The US president, Barack Obama, is expected to announce the move during a two-day visit to Australia, beginning today.

The plan to station Marines at an existing base outside the northern Australian city of Darwin, on the doorstep of South East Asia, would allow the US to disperse its forces more widely in the region - in particular, away from Japan and the US territory of Guam, which are within range of the new generation of Chinese ballistic missiles.

Alan Dupont, the director of the Centre for International Security Studies at the University of Sydney, described the new focus on Asia as "the most significant shift in US strategy since the Cold War".

Mr Obama was due to arrive in Australia today and fly to Darwin tomorrow with the Australian prime minister, Julia Gillard, to announce that 1,000 US Marines would be rotated through Australian bases, where they would conduct training and joint exercises with the Australian military.

Mr Obama's visit is sandwiched between his attendance at this week's Asia-Pacific Economic Cooperation (Apec) meeting in Hawaii and the East Asian Summit in Bali this weekend.

With China apparently set on usurping the US's role as the dominant power in the region, and the US determined to resist that move, Australia - traditionally seen by its more powerful ally as loyal but strategically peripheral - has taken on a new importance.

The head of the US Pacific command, Admiral Robert Willard, said this week the country offered easier access to the South China Sea and its vital shipping lanes than US bases in Japan and South Korea.

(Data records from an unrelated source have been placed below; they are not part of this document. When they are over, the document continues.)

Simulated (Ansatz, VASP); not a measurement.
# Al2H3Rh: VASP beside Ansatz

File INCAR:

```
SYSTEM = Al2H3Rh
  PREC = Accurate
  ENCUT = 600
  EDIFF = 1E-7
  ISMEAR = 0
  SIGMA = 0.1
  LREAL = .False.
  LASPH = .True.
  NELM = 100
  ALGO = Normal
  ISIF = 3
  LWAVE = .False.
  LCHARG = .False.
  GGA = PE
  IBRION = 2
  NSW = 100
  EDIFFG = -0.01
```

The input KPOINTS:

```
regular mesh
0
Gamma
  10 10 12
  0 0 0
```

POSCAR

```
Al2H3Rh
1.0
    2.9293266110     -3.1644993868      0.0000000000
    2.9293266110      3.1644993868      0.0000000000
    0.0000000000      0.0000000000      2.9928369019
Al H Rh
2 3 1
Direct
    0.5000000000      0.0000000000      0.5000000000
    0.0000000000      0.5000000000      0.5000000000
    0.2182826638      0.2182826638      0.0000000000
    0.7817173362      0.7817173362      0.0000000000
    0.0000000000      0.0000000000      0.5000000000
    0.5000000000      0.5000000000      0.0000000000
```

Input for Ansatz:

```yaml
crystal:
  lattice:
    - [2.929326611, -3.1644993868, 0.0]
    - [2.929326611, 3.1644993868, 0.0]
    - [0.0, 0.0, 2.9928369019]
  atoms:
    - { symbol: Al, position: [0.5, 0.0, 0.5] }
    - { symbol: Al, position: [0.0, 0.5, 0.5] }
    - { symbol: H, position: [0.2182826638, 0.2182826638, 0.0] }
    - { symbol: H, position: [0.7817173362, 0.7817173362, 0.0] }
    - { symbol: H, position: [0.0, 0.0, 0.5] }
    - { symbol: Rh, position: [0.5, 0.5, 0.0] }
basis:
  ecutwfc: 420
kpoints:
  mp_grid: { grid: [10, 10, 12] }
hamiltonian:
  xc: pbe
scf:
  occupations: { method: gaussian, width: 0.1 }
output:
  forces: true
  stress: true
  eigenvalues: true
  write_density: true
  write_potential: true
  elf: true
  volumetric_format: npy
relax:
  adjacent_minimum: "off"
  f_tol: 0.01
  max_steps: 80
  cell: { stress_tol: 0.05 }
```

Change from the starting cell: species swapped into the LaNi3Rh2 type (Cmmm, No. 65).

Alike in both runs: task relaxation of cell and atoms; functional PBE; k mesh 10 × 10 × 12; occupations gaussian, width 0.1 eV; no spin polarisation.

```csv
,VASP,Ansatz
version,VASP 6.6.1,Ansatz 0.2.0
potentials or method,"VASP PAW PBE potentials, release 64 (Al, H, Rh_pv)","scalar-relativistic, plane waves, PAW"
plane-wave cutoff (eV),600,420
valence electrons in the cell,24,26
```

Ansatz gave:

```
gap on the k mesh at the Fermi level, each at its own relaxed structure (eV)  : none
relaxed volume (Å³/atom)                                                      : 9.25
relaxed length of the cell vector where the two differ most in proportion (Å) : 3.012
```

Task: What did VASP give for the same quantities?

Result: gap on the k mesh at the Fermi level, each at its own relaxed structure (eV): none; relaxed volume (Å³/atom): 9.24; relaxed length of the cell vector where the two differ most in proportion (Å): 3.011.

Some analysts warned the increased US military activity in Australia, which could see more US warships and submarines visiting Darwin and US weapons and supplies pre-positioned there, risks exacerbating regional tensions. Hugh White, the head of the Strategic and Defence Studies Centre at the Australian National University, said it was bound to be "greeted with displeasure in China".

The stepping up of US engagement comes amid simmering tensions in the South China Sea, with China accused of harassing Vietnamese and Filipino ships last year.

China is also one of several nations with rival claims to the potentially resource-rich Spratly and Paracel islands.

Australia sits in the middle of this unspoken power struggle.

For while it has depended on the US to guarantee its security in the Pacific since the fall of Singapore in 1942, China is now its biggest trading partner, with Australia supplying the iron ore and other raw materials for China's economic development.

"Australia is faced with a difficult diplomatic game of riding two horses simultaneously," said Tom Switzer, a research associate at Sydney University's US Studies Centre.

Analysts believe a greater military presence in Australia would help the US fill a gap between its forces in Japan and South Korea and the Gulf, where it is also planning to station more ground troops and step up Naval visits.

While US troops have been visiting Australia since 1907, and the two countries regularly conduct joint training and exercises, the main US military presence currently consists of a jointly run secret satellite tracking station at Pine Gap, in the Northern Territory, and a Naval communication station near Exmouth, in Western Australia.

The military alliance with the US has always enjoyed strong bipartisan support in Australia and a recent poll by the Lowy Institute for International Policy, an influential think tank, found 59 per cent of Australians regard the alliance as "very important". Mr Obama's visit was timed to coincide with the 60th anniversary of the ANZUS security treaty between Australia, New Zealand and the US.

New Zealand effectively abandoned the treaty in 1985 when it banned US nuclear-powered or armed warships from entering its ports - a ban that remains in place.